Cheaters often are not able to trust others to be loyal to them. After all if they did this themselves, anyone can. If they could violate trust and hurt someone they love in such a deeply damaging way, what’s to stop others from doing it to them?
Being on the receiving end of the pain their spouse is suffering because of the cheating can easily become too much for the straying spouse. At one extreme, they may deny their responsibility for causing the pain and blame their spouse for forcing them to cheat. At the other extreme, they may feel they deserve the punishment, accept it as just, and live out the rest of their lives as a mere shadow of their true selves.
How cheating affects the cheater is complicated and painful. Why do they cheat then?
There are a lot of reasons why cheaters cheat, including:
- emotional immaturity,
- personality disorders: narcissism, borderline personality disorder, and psychopathy.
- childhood trauma, or
- being raised with bad influence regarding relationships.
Cheaters often deeply fear abandonment and seek out their second relationship as something of a security blanket against physical or emotional loneliness.
Repeat cheaters often have certain core negative beliefs. They feel unworthy, feel no one can genuinely love them and so on. As a result of these insecurities, people addicted to cheating tend to avoid intimacy and to compartmentalise and split off part of their sexual, romantic or intimate life. Being intimate with a spouse is problematic for them and they find an escape.
People who cheat will look for opportunities where the potential mate may be in a vulnerable state, such as after a break-up or divorce. When the preyed-upon is in a more vulnerable state, they are more likely to be open to and engage in the cheating behavior because they miss the feeling of being loved and are not emotionally grounded enough yet to set secure boundaries.
Like with all addictions, repeat cheating is a dependency on a ‘drug’ to escape pain, fear and other negative emotions.

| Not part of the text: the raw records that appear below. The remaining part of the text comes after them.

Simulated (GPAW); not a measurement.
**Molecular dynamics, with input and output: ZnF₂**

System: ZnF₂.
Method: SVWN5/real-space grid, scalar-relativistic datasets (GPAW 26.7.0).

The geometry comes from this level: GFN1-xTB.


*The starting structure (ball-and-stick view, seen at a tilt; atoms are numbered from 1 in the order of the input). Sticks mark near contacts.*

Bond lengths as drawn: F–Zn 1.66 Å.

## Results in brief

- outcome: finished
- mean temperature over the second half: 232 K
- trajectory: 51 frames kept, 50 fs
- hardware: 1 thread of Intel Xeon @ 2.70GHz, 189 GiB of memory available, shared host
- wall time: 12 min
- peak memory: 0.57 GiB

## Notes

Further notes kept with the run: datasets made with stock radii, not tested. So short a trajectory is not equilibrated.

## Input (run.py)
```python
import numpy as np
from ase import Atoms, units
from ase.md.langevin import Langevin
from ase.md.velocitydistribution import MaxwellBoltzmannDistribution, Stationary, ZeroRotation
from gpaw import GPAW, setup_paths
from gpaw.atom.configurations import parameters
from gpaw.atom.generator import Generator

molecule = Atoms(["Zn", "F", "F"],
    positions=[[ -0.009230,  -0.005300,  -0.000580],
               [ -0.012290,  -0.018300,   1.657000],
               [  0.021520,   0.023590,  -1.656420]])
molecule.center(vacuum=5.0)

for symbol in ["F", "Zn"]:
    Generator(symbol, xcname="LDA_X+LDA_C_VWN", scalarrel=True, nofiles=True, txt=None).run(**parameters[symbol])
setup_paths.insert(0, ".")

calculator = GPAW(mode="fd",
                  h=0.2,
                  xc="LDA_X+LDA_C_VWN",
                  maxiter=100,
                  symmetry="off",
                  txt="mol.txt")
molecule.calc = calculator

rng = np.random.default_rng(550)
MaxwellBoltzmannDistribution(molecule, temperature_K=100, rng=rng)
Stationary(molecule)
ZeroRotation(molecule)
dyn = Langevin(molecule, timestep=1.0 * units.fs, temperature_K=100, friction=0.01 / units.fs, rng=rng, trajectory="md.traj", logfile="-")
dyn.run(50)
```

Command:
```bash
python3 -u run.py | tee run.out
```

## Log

The prospects for repeat cheaters can be good if addicts give up all the related behaviours and get treatment that addresses their insecurities and their fears around intimacy; in other words the “deeper work”. This might involve:
- Professional help to uncover the root cause of cheating
- Practicing total transparency with the spouse OR
- Changing the relationship type. Instead of cheating, they can find partners who are comfortable with non-monogamy. Sometimes it is better to follow a less traditional — but honest — path, then live a life of destruction, betrayal and lies.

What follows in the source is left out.